Manipulating Traffic Data
The first GPS navigation devices for cars were strictly "dumb" in the sense of picking optimal routes on speed or distance. The past few years have seen models incorporate traffic information to perform on-the-fly route optimization. That information used to come through inaudible frequencies through FM radio but the prevalence of smartphone GPS navigation applications is shifting that to a direct pull via the Internet. But how has that data been derived? Many of those smartphones in cars are transmitting speed and location information back to central servers that aggregate the data to determine flow rates on traffic routes. However, due to users demanding privacy, the traffic aggregators cannot guarantee authenticity of the originating source. What does this mean? Well, a BlackHat presentation shows a proof-of-concept for falsifying traffic data in order to "control" the information passed back to drivers. (pdf)
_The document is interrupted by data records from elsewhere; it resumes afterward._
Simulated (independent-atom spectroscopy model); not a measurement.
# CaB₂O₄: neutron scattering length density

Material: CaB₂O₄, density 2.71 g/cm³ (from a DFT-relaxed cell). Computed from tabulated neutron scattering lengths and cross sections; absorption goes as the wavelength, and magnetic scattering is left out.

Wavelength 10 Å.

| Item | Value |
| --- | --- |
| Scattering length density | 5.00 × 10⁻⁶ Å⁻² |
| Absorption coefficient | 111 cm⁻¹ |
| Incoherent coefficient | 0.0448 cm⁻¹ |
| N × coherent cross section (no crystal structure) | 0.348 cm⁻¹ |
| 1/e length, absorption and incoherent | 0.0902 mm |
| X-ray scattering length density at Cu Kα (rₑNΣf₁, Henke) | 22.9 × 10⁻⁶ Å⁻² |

An attacker could send false location information to Google without being detected and therefore affect the traffic flow analysis. If, for example, an attacker drives a route and collects the data packets sent to Google, he can replay them later with a modified cookie, platform key and time stamps. The attack can be intensified by carrying out several delayed transmissions with different cookies and platform keys to simulate multiple cars. If the attacker adds noise to the measured values (e.g. to the signal strengths of wireless access points), uses different source IP addresses, a distinction between real and fake location information is no longer possible.